This is a long ridge, or rather a series of knobs, running from White Wolf to El Capitan. It stays cool when the Valley is hot. The views are good. But the nicest thing about this hike is that you can do it as a roughly 9 mile cross-country bushwhack with absolutely no bush.

It starts at about 8300 foot elevation. It climbs about a thousand feet to the local high point, then heads south down the ridge. After about a thousand foot descent, you go back up for 700 feet, then descend to about 7700 feet to the El Cap Trail near Ribbon Meadow. Of course, once you are on the trail, you still have to get home. There are four ways home from here: You can take the trail east over El Cap and down the Falls Trail. Or you can descend west to the junction with the Old Big Oak Flat Road. From that point, you can go to Tamarack Flat Campground, the Foresta Trailhead, or to the Valley by the abandoned old road. I've done them all. I think that the eastern route is the most tiring of the bunch, but it does get you directly back to the Lodge, where guys who drove your car back are probably comatose in the bar.
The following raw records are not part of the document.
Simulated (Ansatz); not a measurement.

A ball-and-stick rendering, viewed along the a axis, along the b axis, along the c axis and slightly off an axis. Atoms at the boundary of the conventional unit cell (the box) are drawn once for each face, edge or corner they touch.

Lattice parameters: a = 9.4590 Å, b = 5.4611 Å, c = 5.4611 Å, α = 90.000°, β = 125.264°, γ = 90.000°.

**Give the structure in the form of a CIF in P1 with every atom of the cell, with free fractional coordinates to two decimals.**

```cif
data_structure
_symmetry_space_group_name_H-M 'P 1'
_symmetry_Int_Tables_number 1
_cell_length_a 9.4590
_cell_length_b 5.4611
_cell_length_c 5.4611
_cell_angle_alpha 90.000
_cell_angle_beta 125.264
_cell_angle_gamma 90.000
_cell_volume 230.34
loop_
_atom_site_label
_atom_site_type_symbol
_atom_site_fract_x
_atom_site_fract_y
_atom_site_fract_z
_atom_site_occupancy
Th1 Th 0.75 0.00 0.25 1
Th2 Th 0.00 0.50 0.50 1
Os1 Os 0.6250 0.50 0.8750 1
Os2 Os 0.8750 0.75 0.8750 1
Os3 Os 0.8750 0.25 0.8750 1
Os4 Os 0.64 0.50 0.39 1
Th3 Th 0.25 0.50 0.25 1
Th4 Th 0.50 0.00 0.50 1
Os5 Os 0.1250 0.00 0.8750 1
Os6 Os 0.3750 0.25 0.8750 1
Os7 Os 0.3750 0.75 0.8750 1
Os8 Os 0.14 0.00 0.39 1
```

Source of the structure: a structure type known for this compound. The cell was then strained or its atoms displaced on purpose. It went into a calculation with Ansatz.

This hike is all off-trail from knob to knob, so the actual vertical up and down is more than you might expect from the above description.

The high point at the beginning of the hike is close enough to White Wolf and to Yosemite Creek Campground that you might see someone there, though I never have. I have seen footprints, though. South of there I've never seen any signs of anyone's passing: No footprints, no litter, nothing. It is not untracked wilderness, though. The first part is along the county line, which is also the drainage divide between the Merced and Tuolumne Rivers. In the bad old days, grazing permits were issued for this sort of terrain. The permit boundaries must have aligned with the county borders, because you will see occasion bits of barbed wire on the ground along this section.


A higher resolution version:
http://docs.google.com/leaf?id=0B9ZDeFswongBYTcyN2QxMDUtMTc3ZS00ZWI0LWIzMzMtOTIyZDZmOWQ5ZjYz&hl=en

Route: You could start the hike at White Wolf, but the best place to start is on the campground entrance road (Old Tioga Pass Road) near the county line. See waypoint 1. From here, hike southwest uphill to a saddle on the ridge, and then follow south along the west edge of the ridge. Good views to the west because of a sharp dropoff on your right.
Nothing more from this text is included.